Oklahoma Legislature Urged to Boost Nursing Home Staffing Rules

September 29, 2014

A Seminole woman pleaded with Oklahoma state lawmakers recently to “demand changes in the staffing and other requirements of our state’s long-term care facilities.”

“We tried to do precisely that earlier this year, but the Republicans blocked it,” said Rep. James Lockhart, a Democrat from Heavener, said that while a bill to do just that was introduced earlier this year, Republicans blocked it. The super majorities in the GOP-controlled Legislature also cut $2.2 million from the budget of state Health Department, which oversees the regulation and inspections of nursing homes in the state.

June Ballou told lawmakers that her 98-year-old mother — who is legally blind, hard of hearing, has crippling arthritis, suffered a stroke, and has short-term memory that is “only a few minutes long” – had to be moved into a Norman nursing home approximately two years ago.

“Because of these handicaps, she requires help with every aspect of daily living,” Ballou informed members of the House Committee on Long-Term Care and Senior Services in a Sept. 16 email.

However, staffing in the nursing home is sometimes insufficient, Ballou asserted.

“We have learned that nursing homes meet state-mandated staffing requirements that sometimes are not adequate to meet the needs of the residents of a particular nursing home,” she said. As a result, sometimes the residents miss meals, baths and oral care, and are left out of daily activities such as shopping trips, “because the few aides on duty do not have time to attend to all of their daily tasks.”

Salaries and absentee owners are two primary problems in the industry, said Lockhart, a member of the House’s Long-Term Care and Senior Services Committee. There is high turnover in certified nursing assistant positions because of low wages.

“The same rings true for the long-term care surveyors (nursing home inspectors)” who work for the state Health Department, Lockhart added. “They get trained on how to inspect nursing homes, and learn the state and federal regulations,” then quit to take other jobs in the health care industry that pay better.

Besides the low pay, Lockhart said, long-term care surveyors “spend a great deal of time” on the road, inspecting nursing homes “all over the state,” and are summoned to staff meetings in Oklahoma City. “Travel and spending so much time away from home are often the reasons surveyors give when they resign,” he said.

“Due to the nature of this work, we hire a lot of Registered Nurses for surveyors, said Dorya Huser, chief of Long Term Care Service in the State Health Department. “We do have trouble keeping them, as they are in great demand. I maintain a core stable force, but then we lose 20 percent to 25 percent of our staff annually.”

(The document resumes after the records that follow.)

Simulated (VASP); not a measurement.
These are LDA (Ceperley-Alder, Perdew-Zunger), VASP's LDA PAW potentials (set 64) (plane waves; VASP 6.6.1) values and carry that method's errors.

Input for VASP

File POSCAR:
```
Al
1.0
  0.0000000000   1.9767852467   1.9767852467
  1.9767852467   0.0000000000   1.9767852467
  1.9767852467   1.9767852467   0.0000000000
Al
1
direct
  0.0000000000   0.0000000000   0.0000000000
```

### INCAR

Salaries in the private sector are “very competitive,” Huser acknowledged, “and we are still below those salaries in many areas.”

Nevertheless, she also said she’s uncertain whether low pay or other factors are the principal reason for the high turnover.

“This job requires lots of training, long hours and travel on a routine basis,” she said. “We have tried to increase staff so we can reduce the workload demands and shorten those hours, but have not been able to reach our goal. In order to meet our mandates, we have to work a lot of overtime.”

Huser said she is having trouble filling several vacancies now, and not just among the surveyors. “One thing impacts another, so not having enough surveyors can be compounded by a shortage of management and office staff and further complicate operations.”

Huser said her staff includes:

  • 72 surveyors to inspect 322 nursing homes in Oklahoma;
  • 12 surveyors to monitor assisted living centers, residential care facilities and adult day-care centers, which collectively number about 270 facilities;
  • Five surveyors to inspect 86 facilities for the developmentally disabled;
  • Six life safety code surveyors who perform physical plant inspections on nursing homes and facilities for the developmentally disabled.

The Health Department counted 322 nursing homes and continuum-of-care facilities in Oklahoma this year, a loss of 33 over the past seven years. During that same time frame, the number of residents grew by more than 700: from 18,543 in 2007 to 19,304 last year; the head count has since fallen by almost 300, to 19,006 this year.

Lockhart said among other things his bill, HB 2901, would have increased Oklahoma’s mandatory direct-care-staff-to-resident ratios, particularly at skilled-care facilities.